Friday, June 6, 2014

Set out for the deep and lay your nets. . .

What kills the Church more than anything is when we settle for less than best, when we become comfortable with mediocrity, and when we choose what it easy over what is difficult.  The Church has not failed because we set our sights too high; all our failures have come when we set our sights too low.

John Paul II said once "Do not be afraid. Do not be satisfied with mediocrity. Put out into the deep and let down your nets for a catch."  He got it right.  The fear of failure is often the singular cause of our easy goals and hopes.  We are so afraid we will fail, we find it easier not to dream or hope or expect or even trust in the Lord for great things, only for small.

I know it of myself and I know it in the congregations I have served.  Settling is death.  It kills the spirit of the community and it dooms us to succeed only at that which is mediocre, trite, and banal.  Let me be clear here.  I am not directing us to be self-important snobs.  I am not thinking of an entrepreneurial spirit or even the spirit of adventure.  I am not speaking here of unbridled optimism or of the independent streak of the pioneer and his or her can do attitude.  I am speaking of faith. 

Luther once said that something must be dared in the name of Christ.  He got it right.  We cannot wait until all our ducks are in a row, until we have banked all our resources, until the last volunteer is signed up.  The Church will die waiting for the risk to be minimized and the goal set low enough so that we can call our failures successes and comfort ourselves with small victories.

I see this in our stewardship of God's resources when what we can afford trumps everything else.  I see this in the way we lay our plans.  I see this in the way we turn the other cheek to beauty and settle for what will get us by.  We look out at the pews and we clergy wonder why our people are so fearful, so hesitant, and so unwilling to trust in the Lord whose mercies are new every morning and whose grace is the profound suffering that gave us life on the cross.  They only mirror our own fears and insecurities. 

Preachers who wait until late in the week to begin thinking about the Sunday sermon have condemned themselves to what is passable or what will fill the time slot instead of wrestling with the text, putting to bear the full resources of the mind and heart, and laboring to write as nobly as the Gospel we proclaim.  Parishes in which we settle for squeak boxes instead of organs and pay a pittance to someone to play the wretched instrument because we are sure we cannot afford better (the Church of Bach where Bach cannot be played because the organ cannot handle it and the organist is unskilled).  Missionaries who are forced to beg from us for a dollar here and a dollar there while the field is ripening as the clock clicks away the time.  I could go on... You know better than I what this is about.

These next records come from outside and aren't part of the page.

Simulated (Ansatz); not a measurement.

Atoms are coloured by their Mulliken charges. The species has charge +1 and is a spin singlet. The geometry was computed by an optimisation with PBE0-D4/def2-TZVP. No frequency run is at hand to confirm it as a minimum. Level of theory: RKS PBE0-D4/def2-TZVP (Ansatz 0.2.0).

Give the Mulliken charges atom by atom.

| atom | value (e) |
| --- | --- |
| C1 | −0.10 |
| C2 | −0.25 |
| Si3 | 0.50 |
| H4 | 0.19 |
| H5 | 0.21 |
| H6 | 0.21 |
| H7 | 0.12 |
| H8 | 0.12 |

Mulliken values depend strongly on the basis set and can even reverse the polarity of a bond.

Jesus did not die so that His Church could play it safe and easy.  Jesus did not rise so that His Gospel would take second place to comfort, convenience, and affordability.  High expectations go with the Gospel.  We are daily and richly confronted with the currency of our salvation -- not silver or gold but the holy and precious body and blood of Christ in suffering and death.  But it is too dang easy for us to allow God to be generous while we choose what is ordinary.  There is nothing ordinary about the Gospel.  There is nothing ordinary about the means of grace (for even there the ordinary element is transformed into the spectacular by the Word and Spirit of the Lord).

It is like we sniff with Judas and the other disciples about the waste of expensive ointment on Jesus because we know if this woman is lauded for it, we might be expected to return to Him something more than average. As I look out at my own parish, I so often wish that someone would speak up at a meeting and just once challenge us "Why not???"  Why not increase our support of missions... why not support the work of another called Pastor in our midst... why not expect every member in worship and Bible study every week... why not sing in the choir or serve as acolyte or teach Sunday school or work in the food pantry or whatever... 

We all know why not...  Trust is not easy, beauty is not affordable, sacrifice is not without pain, service is not without cost... We are like the Emmaus Road disciples who do not recognize Jesus in our midst... The crucifix stands before us but we are distracted from its glory... the Word is read and proclaimed among us but we hear only the voice of the Pastor... the table of the Lord is set but we smell only bread and taste only wine... all because we fear that if it is all what it claims to be, we cannot remain the same old people we were... and that is exactly the point!